In a significant step toward industrial transformation, Côte d’Ivoire has launched a new cocoa processing complex in the town of Divo, aiming to shift the country’s economic model from raw export to local value creation.
The facility, named Cacao SA, represents a major investment of 32 billion CFA francs (approximately $56.4 million), according to reports from the Ecofin Agency. With an annual processing capacity of 36,000 tonnes, the plant is poised to become a cornerstone in the country’s bid to expand its agro-industrial base.
The complex features five production lines dedicated to the manufacturing of various cocoa-based products, including cocoa paste, cocoa butter, and chocolate. This marks a significant departure from the historical trend of exporting raw cocoa beans with limited local transformation.
“This investment is not just about numbers. It’s a major shift in strategy—one that focuses on building national value,” said a government official at the launch.
Ivory Coast is the world’s leading cocoa producer, yet it continues to process only a small share of its harvest. With the commissioning of modern industrial facilities like Cacao SA, supported by progressive public policy, the government aims to change that narrative.
The launch of the Divo plant aligns with the broader ambition of creating skilled employment opportunities in cocoa-growing regions, enhancing national revenues, and strengthening resilience to global commodity price volatility.

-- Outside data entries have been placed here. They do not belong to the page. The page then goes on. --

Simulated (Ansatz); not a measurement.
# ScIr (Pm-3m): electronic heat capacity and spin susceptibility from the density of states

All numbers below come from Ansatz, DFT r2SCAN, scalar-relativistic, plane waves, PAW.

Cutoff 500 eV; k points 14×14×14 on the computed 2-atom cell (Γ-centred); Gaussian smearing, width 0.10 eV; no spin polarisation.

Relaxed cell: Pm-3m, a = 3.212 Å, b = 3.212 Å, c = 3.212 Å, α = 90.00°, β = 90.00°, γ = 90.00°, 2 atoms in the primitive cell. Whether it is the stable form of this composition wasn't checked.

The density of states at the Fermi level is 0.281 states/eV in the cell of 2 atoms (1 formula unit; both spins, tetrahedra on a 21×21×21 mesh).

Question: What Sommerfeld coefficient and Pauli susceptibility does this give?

For analysts, the move sends a strong message to stakeholders along the cocoa value chain: the future lies in processing locally, creating finished and semi-finished goods within national borders, and transforming the agricultural sector into a true engine of industrial growth.
As the global chocolate industry continues to grow, Ivory Coast’s efforts to climb the value chain could reshape the country’s role from raw supplier to a key player in finished cocoa product markets.